U.S. Supreme Court

Is State Secrets Doctrine Used for Cover-up?

The aftermath of a 1953 U.S. Supreme Court ruling affirming the state secrets doctrine shows why the decision needs to be revisited, the New York Times says in an editorial.

The decision, United States v. Reynolds, cited national security concerns in refusing to allow three widows access to an accident report regarding the crash of a military aircraft that killed their husbands.

When documents about the crash finally came to light a few years ago, “it became clear that the government had lied,” the newspaper said. “The papers contained information embarrassing to the government but nothing to warrant top secret treatment or denying American citizens honest adjudication of their lawsuit.”

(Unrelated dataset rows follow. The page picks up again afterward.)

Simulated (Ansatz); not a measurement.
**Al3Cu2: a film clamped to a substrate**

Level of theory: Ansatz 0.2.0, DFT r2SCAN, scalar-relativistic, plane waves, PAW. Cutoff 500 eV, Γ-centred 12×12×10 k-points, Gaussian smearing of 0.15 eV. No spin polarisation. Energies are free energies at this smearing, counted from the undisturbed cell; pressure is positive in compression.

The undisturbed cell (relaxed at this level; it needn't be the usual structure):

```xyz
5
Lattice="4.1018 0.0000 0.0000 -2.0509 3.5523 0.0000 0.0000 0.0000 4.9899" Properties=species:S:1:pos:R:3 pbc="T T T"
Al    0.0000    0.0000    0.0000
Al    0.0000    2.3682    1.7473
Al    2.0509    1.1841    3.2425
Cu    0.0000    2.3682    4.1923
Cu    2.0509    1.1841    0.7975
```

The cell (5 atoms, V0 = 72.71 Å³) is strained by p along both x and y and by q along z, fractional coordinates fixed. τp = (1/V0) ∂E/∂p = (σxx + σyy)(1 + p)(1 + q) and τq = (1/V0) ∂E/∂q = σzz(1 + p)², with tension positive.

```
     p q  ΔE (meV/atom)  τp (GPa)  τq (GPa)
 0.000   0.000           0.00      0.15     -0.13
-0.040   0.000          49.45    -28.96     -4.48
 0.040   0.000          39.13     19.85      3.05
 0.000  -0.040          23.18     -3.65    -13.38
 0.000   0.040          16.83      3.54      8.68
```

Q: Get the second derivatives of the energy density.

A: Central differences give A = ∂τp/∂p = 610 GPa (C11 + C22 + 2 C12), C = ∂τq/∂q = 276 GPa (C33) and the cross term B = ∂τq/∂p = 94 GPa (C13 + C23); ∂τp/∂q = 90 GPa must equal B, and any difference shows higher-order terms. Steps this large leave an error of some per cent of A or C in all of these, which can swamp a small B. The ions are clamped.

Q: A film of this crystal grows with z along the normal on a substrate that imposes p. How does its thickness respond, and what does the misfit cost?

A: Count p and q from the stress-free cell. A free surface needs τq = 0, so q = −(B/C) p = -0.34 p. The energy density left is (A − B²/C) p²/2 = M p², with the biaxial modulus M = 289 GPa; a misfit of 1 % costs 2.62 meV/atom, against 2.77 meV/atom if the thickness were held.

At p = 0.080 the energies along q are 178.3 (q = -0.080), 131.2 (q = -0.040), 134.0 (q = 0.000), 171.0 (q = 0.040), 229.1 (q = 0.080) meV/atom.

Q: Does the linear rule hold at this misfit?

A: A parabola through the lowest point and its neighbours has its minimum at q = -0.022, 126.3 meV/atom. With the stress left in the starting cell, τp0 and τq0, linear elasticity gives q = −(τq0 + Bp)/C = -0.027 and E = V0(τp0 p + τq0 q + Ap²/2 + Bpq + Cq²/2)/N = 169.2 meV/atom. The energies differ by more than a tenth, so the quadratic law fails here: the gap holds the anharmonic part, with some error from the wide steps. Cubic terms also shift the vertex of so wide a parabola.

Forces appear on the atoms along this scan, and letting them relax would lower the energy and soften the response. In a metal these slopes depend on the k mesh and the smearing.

The editorial suggests the government could be relying on the state secrets doctrine for similar reasons in the case of Khaled el-Masri, who has been unable to get a court hearing for his challenge to the CIA’s “extraordinary rendition” program. He says he was detained and tortured in an overseas prison under the CIA program in a case of mistaken identity.

The U.S. Supreme Court declined to hear the case on Tuesday.

“It’s hard to imagine what, at this point, needs to be kept secret, other than the ways in which the administration behaved irresponsibly, and quite possibly illegally, in the Masri case,” the editorial says.